Contributors to this thread:
I shot an 8 pointer on Saturday before the thunderstorms hit. I didn’t track my arrow well but saw a splash in the stream directly below the deer from 20yards and assumed it went low. I found my arrow about 10 yards away (maybe it bounced off a rock) and the mechanical had white cartlidge and short white hair about 6 inches up the arrow. The deer kicked off and sprinted off, never stopped. I didn’t have time to search for blood trail. Did I go low? Any advice on how to track without a blood trail?
Sounds like brisket to me
Or belly. Fat and not cartilage. Why didn’t you have time to look ?
Started to thunder and lightning. Storm blew in quick
You always look. You do everything in your power to find the animal. You don’t worry about getting wet or going to work….. go back and grid search. For days if you have to. Then you’ll understand what this is about and what you owe the animal.
And then go get some lighted nocks and practice with them. So you can see your arrow. Shoot straight.
Mis typed I looked and did circles at the last spot I saw the deer. Did circles to up 50 yards moving 5 yards at a time, but no blood spotted while down pouring. Also cautious to push the deer since it was 20 mins after shot
Saw a deer hit low like that go a very long way. When it was found ,it had eviscerated through the wound. It did leave a slight blood trail and there was no rain. When rain is predicted I often ask myself if I want to chance wounding and loosing a deer because of weather. Great that you made an effort to track.
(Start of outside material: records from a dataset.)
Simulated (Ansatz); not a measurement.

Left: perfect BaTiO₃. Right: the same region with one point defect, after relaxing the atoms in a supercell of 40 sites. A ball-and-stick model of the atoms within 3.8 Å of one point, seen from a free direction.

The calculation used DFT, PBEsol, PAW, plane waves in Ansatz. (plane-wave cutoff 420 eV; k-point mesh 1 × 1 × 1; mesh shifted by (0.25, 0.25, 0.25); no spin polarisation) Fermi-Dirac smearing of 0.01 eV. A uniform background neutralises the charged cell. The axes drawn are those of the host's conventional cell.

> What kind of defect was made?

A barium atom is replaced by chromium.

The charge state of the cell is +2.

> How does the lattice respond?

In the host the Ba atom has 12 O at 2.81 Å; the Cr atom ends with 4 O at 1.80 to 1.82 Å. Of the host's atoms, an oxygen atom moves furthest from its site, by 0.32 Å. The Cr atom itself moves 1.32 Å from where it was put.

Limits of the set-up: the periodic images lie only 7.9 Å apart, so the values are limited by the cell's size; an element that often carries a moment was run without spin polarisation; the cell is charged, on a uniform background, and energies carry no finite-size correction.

What blood said!!!! This new generation of hunter baffles me!!!!.(.thank face f**k and tv)..get on your hands and knees and look for overturned leaves,broken twigs,bent grass..everything looks different when you're down low......yes deer move to an extent in or before major storms ..but like BD said,weigh your options
I agree that it sounds like a brisket hit. Also, there are plenty of guys on this site that would help find a deer. If it was light hit or bad placement of a shot I wouldn't go looking for it right away, you're going to push the deer further and further away which mean more area to cover. I would back out and wait several hours, depending upon the hit, and then do a grid search slowly and methodically. From the deer's reaction sounds like a non-mortal wound.
We’ve all been there and it sucks. It happened to me last year and I’ve been at this game a long time. What you will learn is that each and every scenario is different and you need to make a decision. The correct decision comes with years of experience, so stick with it and learn from each event. Blood is correct in that the best tool to help eliminate these occurrences is a good lighted nock. Obviously the other variable is shot placement. My shot placement was a bit low last year but I didn’t know that because the cheap lighted mock I was using didn’t light. I found the deer the next day but not before the coyotes and believe it or not somebody beat me to it and cut off its antlers. It was a dreadful experience! But I learned from it
LB, that's a horror show.
Yup. Not that the size of the buck makes a difference in these situations but it was a 130” + 8 point that I had passed on for two years. He was 4 1/2 yrs by my calculations.
I lost deer like everyone else. But I too like everyone else look for broken twigs, bent grass, turned leaves , blood drips and don’t give up till exhausted the trail - do you mark last blood with marker - don’t go tromping thru - take step by step
Glad letitfly made a typo in original post and he actually made a solid attempt to track. Also happy to see the (mostly) positive response from the usuals offering tips on tracking and weighing shoot/don’t shoot situations, specifically weather-related. Young hunters need encouragement and help. I’m a young(er) hunter myself, and the positive responses encourage me to ask for help if I’m ever in need. Best of luck out there boys!
Brendan, every season is a lesson. We've recovered deer after finding one telling drop of blood.
"Any advice on how to track without a blood trail?"
Deer tend to circle around back to the area they came from in a situation like that. I'm guessing you were not in the areas where the tornados touched down?
Big dog, you are absolutely right. Luckily I have never shot at one I haven’t recovered, but certainly had some difficult tracks. I remember one a few years ago that a buddy of mine shot and went into a stream; no blood anywhere; but we packed a cooler and sat in the area for a few hours until the vultures started to circle, then did a grid pattern until we found her. In my comment I was merely stating that I’m glad the OP did look for the deer and am appreciative of the positive encouragement most gave rather than slam this dude for a typo or somewhat inexperience. If anyone needs some help in the northwest corner area I’m always here to do so. Sitting my ass in the stand right now multitasking work emails and grunt calls.